04.01 · Word Embedding Models — Deep Dive
Level: Intermediate
Pre-reading: 04 · Word Embeddings
Word2Vec in Detail
Word2Vec learns embeddings by predicting context from words (or vice versa).
Skip-gram Training
Training example:
Sentence: "The quick brown fox jumps"
Window size: 2
Center: "quick" → Context: "The", "brown"
Center: "brown" → Context: "quick", "fox"
Center: "fox" → Context: "brown", "jumps"
The model learns to maximize similarity between word vectors and context vectors.
GloVe vs Word2Vec
| Word2Vec | GloVe | |
|---|---|---|
| Method | Prediction task (skip-gram/CBOW) | Matrix factorization + prediction |
| Computation | Fast, uses only local windows | Uses global co-occurrence matrix |
| Quality | Good | Often better on analogy tasks |
| Speed | Fast | Slower (matrix factorization) |
FastText: Subword Embeddings
Instead of embedding words, embed character n-grams:
Word: "running"
Character 3-grams: "run", "unn", "nni", "nin", "ing"
Embedding = average of all n-gram embeddings
Benefits: - Handles OOV (out-of-vocabulary) words - Better for morphologically rich languages - Robust to misspellings
Contextual Embeddings
Modern approach: embeddings depend on context.
BERT
Bidirectional Encoder Representations from Transformers
Uses Transformer encoder with masked language modeling: - Mask random words - Predict them from context - Learn contextual embeddings
ELMo
Stacks bidirectional LSTMs, concatenates all layers → contextual embedding.
Using Embeddings in Practice
For Semantic Search
query_embedding = model.embed("best pizza in NYC")
doc_embeddings = [model.embed(doc) for doc in documents]
similarities = [cosine_similarity(query, doc) for doc in doc_embeddings]
top_k = argsort(similarities)[-k:]
For Classification
document_embedding = average(embeddings of words in document)
classifier = LogisticRegression()
classifier.fit(document_embeddings, labels)
For Clustering
embeddings = [model.embed(doc) for doc in documents]

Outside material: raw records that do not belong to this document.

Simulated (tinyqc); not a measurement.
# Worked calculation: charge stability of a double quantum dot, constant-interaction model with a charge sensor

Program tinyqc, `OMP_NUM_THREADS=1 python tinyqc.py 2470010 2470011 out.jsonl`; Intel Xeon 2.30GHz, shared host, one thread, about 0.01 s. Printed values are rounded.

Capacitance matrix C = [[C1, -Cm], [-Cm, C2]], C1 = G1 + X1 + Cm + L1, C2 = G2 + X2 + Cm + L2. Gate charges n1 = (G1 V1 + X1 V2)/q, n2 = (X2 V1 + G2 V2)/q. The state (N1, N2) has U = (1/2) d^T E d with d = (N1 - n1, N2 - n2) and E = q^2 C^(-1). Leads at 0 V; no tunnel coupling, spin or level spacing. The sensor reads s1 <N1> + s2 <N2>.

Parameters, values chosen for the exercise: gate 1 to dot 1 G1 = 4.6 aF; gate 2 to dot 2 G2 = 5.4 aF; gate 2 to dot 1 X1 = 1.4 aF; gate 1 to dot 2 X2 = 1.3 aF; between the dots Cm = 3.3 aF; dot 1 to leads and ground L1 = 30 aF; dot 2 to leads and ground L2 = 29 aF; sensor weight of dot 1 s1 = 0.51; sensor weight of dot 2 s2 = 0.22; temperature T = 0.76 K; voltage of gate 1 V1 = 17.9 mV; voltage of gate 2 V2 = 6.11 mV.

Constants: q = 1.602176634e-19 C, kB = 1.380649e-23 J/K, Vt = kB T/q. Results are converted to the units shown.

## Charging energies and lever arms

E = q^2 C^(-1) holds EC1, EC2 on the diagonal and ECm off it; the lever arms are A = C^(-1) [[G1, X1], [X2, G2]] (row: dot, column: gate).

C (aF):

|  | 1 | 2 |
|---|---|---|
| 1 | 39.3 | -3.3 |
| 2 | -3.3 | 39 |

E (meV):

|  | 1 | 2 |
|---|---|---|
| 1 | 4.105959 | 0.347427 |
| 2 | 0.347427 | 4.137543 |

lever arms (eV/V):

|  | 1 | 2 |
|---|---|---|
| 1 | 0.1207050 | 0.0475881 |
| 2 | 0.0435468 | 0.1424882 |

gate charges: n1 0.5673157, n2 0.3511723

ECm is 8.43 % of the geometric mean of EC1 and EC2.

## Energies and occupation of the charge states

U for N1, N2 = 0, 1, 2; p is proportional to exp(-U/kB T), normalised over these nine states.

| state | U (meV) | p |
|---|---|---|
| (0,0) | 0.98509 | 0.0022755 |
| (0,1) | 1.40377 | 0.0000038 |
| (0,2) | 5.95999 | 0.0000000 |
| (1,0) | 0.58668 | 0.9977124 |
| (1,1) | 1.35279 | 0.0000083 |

clusters = KMeans(embeddings, k=5)
Should I use pre-trained or train my own embeddings?
Use pre-trained for most cases. Only train your own if you have very specialized vocabulary or domain.
How many dimensions should embeddings have?
Typical: 100–300. Larger = more expressive but slower. Smaller = faster but less capable.
How do I compare embeddings from different models?
Carefully! Embeddings from different models aren't directly comparable. Normalize or use relative similarity (nearest neighbors) instead of absolute values.